We made a Thanksgiving dinner using only recipes by MLB players
Thanksgiving menus tend to be predictable, and that's not a bad thing. Who doesn't look forward to mashed potatoes, gravy and pumpkin pie? But this year, I got my hands on "Diamond Dishes: From the Kitchens of Baseball's Biggest Stars," "The Big Hurt's Guide to BBQ and Grilling," and "The Nolan Ryan Beef and Barbecue Cookbook," and tried to find out if it was possible to cook an approximation of a Thanksgiving dinner using only MLB players' recipes.
I made a few rules for this exercise -- the recipes had to be related to the traditional holiday meal (no Derek Jeter pancakes), and they had to be cooked by the player or someone related to him. As much as I'm sure Miguel Cabrera enjoys eating saffron and shrimp risotto, one of his recipes from "Diamond Dishes," I doubt he's whipping it up for himself.
So, let's get this meal started.
Appetizer: Guacamole Gonzalez
Every good holiday meal has some kind of dip, so I chose Adrian Gonzalez's guacamole from "Diamond Dishes." It's a simple recipe, but one that Gonzalez actually makes himself. The serrano peppers add the perfect kick, and it takes less than 20 minutes to throw together:
Adrian looks more professional making it than I did, though:
Sides: Frank Thomas' Buttered Cast-Iron Cornbread and Nolan Ryan's Spinach Casserole
I know what you're thinking -- doesn't Ryan's cookbook have "beef and barbecue" in the title? Why did you make a vegetable recipe? Well, sirloin steaks aren't particularly identified with Thanksgiving, and spinach is good for you. This casserole is also cheesy and delicious, so it's like you're not eating a vegetable at all!
Clearly Ryan has become quite the gourmand in his retirement. I'd make this casserole again, and it's definitely a suitable replacement for green bean casserole, if you want to shake things up.
Now, I've got to be honest -- Frank Thomas' cast-iron cornbread is meant to be made on a grill, but my grill is tiny and it's cold outside, so I made it in the stove. However, it still turned out pretty well:
Thomas promises a "fluffy, unsweetened bread that makes a perfect side," and that's almost true. It's fluffy and unsweetened, but just a little too salty to be perfect.
The Bird: Albert Pujols' "Home Run Chicken"
According to "Diamond Dishes," this recipe, straight from Deidre Pujols' (Albert's wife) kitchen, actually will increase your chances of hitting a home run.
This was vibrant and tasty, and the long cooking time just makes all the crisp flavors stand out more. Look, I know turkey is traditional, but wouldn't you rather eat some home run chicken and then go destroy the rest of your family in whatever after-dinner game you play? Flag football, softball, Scrabble -- it doesn't matter, you'll win.

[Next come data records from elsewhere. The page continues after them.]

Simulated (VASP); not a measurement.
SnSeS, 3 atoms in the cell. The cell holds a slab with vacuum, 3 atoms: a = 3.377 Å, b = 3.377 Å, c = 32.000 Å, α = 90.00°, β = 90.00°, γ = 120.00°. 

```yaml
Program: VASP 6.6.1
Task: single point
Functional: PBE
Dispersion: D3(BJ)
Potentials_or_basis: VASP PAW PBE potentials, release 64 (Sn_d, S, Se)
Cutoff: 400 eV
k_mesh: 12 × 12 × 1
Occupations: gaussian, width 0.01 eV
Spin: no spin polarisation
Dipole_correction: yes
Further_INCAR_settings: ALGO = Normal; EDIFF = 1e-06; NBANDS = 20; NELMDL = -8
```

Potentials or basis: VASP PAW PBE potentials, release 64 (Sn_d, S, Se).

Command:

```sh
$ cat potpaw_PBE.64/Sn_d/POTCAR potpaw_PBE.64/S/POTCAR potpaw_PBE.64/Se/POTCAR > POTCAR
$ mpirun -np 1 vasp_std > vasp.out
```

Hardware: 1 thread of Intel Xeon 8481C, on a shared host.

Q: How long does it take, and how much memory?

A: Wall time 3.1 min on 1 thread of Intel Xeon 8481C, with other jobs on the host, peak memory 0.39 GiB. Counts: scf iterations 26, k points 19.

Dessert: Ruth Ryan's Special Occasion Carrot Cake
Unfortunately, no Major Leaguers appear to have pumpkin pie recipes in their back pockets. So I chose something else orange -- carrots. This recipe is Ryan's wife Ruth's, and it's a dessert everyone will love. I made the cake in two large pans instead of three small ones, so I ran out of frosting and had to go for a more … rustic … look, but it was still delicious:
Probably because the frosting contains a pound of sugar.
It turns out making an MLB Thanksgiving wasn't hard at all, it just required a little flexibility:
But I still need someone to get me "Fowl Tips" by Wade Boggs for next year.